SUBSCRIPTION AGREEMENT
Exhibit 10.23
This Subscription Agreement (the “Agreement”) is entered into effective as of as of January 10, 2011 by and between Xxxxxx Xxxxxx (“Investor”) and Public Media Works, Inc., a Delaware corporation (‘PMW” or the “Company”), with reference to the following facts:
WHEREAS, Investor desires to convert certain outstanding debt obligations of the Company and purchase shares of Company Common Stock, $0.001 par value (the “Common Stock”) and warrants to purchase Common Stock, and the Company desires to convert such debt and sell shares of Common Stock and warrants to the Investor based on the terms and representations contained herein;
NOW, THEREFORE, for good and valuable consideration, the receipt and sufficiency of which is hereby acknowledged, Investor and the Company agree as follows:
1. Payment of Purchase Price; Issuance of Common Stock and Warrants.

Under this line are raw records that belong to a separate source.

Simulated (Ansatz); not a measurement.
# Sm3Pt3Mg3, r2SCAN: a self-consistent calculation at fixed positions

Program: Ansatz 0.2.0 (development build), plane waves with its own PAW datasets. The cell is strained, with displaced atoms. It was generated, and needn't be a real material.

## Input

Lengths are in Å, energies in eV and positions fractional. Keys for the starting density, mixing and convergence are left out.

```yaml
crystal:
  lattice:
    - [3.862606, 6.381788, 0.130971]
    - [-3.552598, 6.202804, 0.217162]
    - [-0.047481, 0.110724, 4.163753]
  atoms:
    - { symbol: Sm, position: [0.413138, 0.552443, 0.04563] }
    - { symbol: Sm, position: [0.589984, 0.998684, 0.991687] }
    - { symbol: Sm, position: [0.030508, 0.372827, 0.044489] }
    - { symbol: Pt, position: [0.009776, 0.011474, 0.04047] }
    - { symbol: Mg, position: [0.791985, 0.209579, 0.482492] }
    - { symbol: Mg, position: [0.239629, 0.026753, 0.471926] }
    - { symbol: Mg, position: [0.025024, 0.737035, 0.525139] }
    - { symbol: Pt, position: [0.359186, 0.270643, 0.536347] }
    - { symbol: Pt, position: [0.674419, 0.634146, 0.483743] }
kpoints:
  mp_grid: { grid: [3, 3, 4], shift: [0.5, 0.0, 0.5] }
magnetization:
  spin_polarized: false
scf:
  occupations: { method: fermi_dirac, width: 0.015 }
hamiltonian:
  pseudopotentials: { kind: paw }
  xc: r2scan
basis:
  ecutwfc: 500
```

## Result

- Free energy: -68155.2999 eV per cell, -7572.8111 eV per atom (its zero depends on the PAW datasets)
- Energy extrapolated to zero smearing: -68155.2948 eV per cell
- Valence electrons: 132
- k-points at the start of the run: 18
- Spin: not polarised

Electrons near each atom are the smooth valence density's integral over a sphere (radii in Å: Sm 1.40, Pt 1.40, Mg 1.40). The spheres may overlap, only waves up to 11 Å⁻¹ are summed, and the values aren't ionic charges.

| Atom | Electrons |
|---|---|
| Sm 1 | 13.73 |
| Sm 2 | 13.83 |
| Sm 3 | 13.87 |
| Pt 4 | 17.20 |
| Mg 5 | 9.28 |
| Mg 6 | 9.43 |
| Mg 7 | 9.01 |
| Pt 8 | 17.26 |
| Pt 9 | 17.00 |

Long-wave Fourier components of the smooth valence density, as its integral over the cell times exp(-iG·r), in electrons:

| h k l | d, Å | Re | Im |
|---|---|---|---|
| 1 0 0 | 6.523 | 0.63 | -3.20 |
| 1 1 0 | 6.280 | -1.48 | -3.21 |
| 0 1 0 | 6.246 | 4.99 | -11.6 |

(a) In exchange for Investor’s payment in the amount of $129,304.87 through the conversion of outstanding debt as described in Section 2(a) below, the Company shall (i) issue Investor 172,406 shares of Common Stock at a price of $.75 per share; and (ii) issue Investor warrants (the “Warrants”) to purchase up to 172,406 shares (in whole or in part) of Common Stock at an exercise price $1.00 per share. The warrants shall be issued to Investor pursuant to the terms of a mutually agreeable Warrant Agreement which shall provide for a 3 year term and cash exercise. The Company shall issue the stock certificate to the Investor as provided on the signature page.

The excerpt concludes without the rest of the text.